The UK has a system which requires any company paying “yearly” UK-source interest to a non-UK resident to withhold income tax from that interest at the basic rate (currently 20%) .
In the recent case of Hargreaves Property Holdings v HMRC, the First-tier Tribunal (FTT) (Tax Chamber) considered various interest-bearing loans from connected parties over a number of years, all of which were designed to be short term loans, and which were repaid within approximately one year of the advancement of the loan. HMRC argued that the borrowing company had a duty to deduct withholding tax on the interest payments.

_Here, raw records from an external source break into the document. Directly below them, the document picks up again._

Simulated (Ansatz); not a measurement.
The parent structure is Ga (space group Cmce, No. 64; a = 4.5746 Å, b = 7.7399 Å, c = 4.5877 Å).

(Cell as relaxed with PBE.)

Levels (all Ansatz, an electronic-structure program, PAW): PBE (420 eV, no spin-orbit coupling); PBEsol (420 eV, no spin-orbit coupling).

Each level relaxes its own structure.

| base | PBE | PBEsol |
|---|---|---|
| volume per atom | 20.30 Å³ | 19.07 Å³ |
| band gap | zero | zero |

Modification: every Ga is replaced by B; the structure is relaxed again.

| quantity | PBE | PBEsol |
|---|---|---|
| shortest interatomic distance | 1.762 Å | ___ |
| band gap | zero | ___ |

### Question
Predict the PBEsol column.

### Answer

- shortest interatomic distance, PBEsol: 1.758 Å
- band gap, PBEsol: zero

Reviewing these arrangements, the FTT held that:
- the “underlying commercial reality” was that the interest payments did have a UK source since the interest was always going to be paid by a UK resident debtor out of its assets situated in, and the profits of activities conducted in, the UK (applying the decision of the court of appeal in Ardmore Construction Limited v the Commissioners for Her Majesty’s Revenue and Customs );
- interest on short-term loans which are repaid within a year out of the proceeds of new loans from the same lenders are likely to be “yearly” in nature – particularly where the series of loans was, on the balance of probabilities, intended to provide long-term funding for the borrower (applying the Hay tests approved by the Supreme Court in The Commissioners for Her Majesty’s Revenue and Customs v Joint Administrators of Lehman Brothers International  UKSC 12); and
- the potential availability of treaty relief under the Guernsey/UK double tax treaty was irrelevant in this case as Hargreaves Property had not made a claim for relief.
It therefore concluded that the withholding obligation did apply to Hargreaves Property, which had a duty to account to HMRC for the tax which should have been withheld.
This is a useful reminder that it is not possible to circumvent the withholding obligation by using a series of short term loans: where the intention is to provide long-term funding for the borrower, the interest payments will likely be “yearly” in nature.
The case also re-emphasises that where there is a UK resident borrower paying interest out of funds which derive from UK assets or profits, any interest payments will almost always be UK source – regardless of provisions in the loan agreement requiring that interest payments be made offshore. So, for example, loans by offshore trustees to UK resident beneficiaries may well give rise to a withholding obligation in respect of any interest paid by the beneficiary. If there is a tax treaty, relief may be available but only if it is claimed and HMRC give permission for the interest to be paid without any deduction of tax.